Personal leadership is not only about improving yourself, and your own skills, but it is also about supporting others and bringing about change. In this series of Humans of EEMCS, we talk to four people who are dedicated to personal leadership causes within the faculty, in addition to their normal duties. This fall, for example, there are elections for the EEMCS OdC. We find out what drives people to use their personal leadership skills to devote themselves to these and other committees.
"My personal example is my mother. Ever since I was very young it has been the three of us: my mother, my sister and me. She has been through a lot. It is a testament to a lot of strength when you pull yourself together and keep going.
Strong women who take their place in the world, they are truly my role models. I follow a few of them on social media and in the faculty I also work with women who I find inspiring. Because of them I see how important it is to be sure of yourself, to choose yourself, but also not to be afraid to make mistakes and to keep developing yourself. I do that myself, for example, by having conversations with a job coach.
I think that personal leadership álso means that you choose yourself. But also that you take responsibility for your own actions. It sounds a bit cliché, but 'a better world starts with you', that is what personal leadership stands for. Only then can you really make a change.
I believe that the best place to be a personal leader is in a socially safe environment. I apply this in my role within the EEMCS Diversity and Inclusion Team (EDIT). I want to make changes to achieve social safety, and in doing so, create a better faculty. I think it is imperative that a work or study environment is safe for all of us, and that everyone feels seen and valued.
It is important that people realize that creating a more diverse and inclusive work environment, is only possible if everyone takes responsibility for it. And if we are also aware that some things can feel socially unsafe to others. For example, I was once at a meeting about sustainability. And someone said, "The lights in the parking garages on campus are always on and that's not sustainable." But as a woman, I thought: if the lights aren't on, I won't park my car there. I'm not going to get my car in a dark parking garage at night. That seems like a very small thing, but as a woman you understand that right away. And I certainly don't think that things like this don’t bother men at all. But it can be a subtle difference in how safety is perceived.

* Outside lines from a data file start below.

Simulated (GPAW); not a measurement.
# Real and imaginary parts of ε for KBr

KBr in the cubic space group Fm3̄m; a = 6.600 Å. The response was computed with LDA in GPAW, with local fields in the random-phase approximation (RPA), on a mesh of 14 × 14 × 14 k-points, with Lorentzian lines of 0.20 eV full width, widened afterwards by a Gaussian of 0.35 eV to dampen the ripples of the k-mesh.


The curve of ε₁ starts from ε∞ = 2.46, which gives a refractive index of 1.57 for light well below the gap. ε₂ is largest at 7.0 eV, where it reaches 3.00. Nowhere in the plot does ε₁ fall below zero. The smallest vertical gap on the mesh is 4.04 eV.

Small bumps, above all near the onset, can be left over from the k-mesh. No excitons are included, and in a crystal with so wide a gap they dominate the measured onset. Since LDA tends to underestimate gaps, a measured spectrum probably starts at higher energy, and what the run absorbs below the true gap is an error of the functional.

The responsibility to make change happen cannot fall on EDIT alone. It can only happen if people at all levels of the organization take part in it. One way that could be done is, for example, by managers asking employees during an R&O interview: what have you done this year to make TU Delft a socially safe place? And that could be something small, such as ensuring that colleagues talk to each other more. Or that you have made sure that someone who felt excluded is now part of the group.
My wish for the future is that it becomes a unique selling point of the university that it is a socially safe environment. And that new students say, “I'm going to study at EEMCS and I've heard that it's very diverse and inclusive.” And I also would like to have a higher turnout at EDIT events in the future. I hope that at our next event we won’t even have enough room for everyone that wants to attend. Right now that is far from being the case.
That is why, I would like to take this opportunity to do a little bit of advertising. Are you interested in different topics around social safety, diversity and inclusivity, such as discrimination or gender equity? Then come to one of our events, or join EDIT!
I am proud to say that I work at TU Delft. That's also because I am a member of EDIT, which makes me feel more connected to the faculty and see developments taking place in the field of social safety. And that is my dream, that everyone can proudly say that they study or work at TU Delft."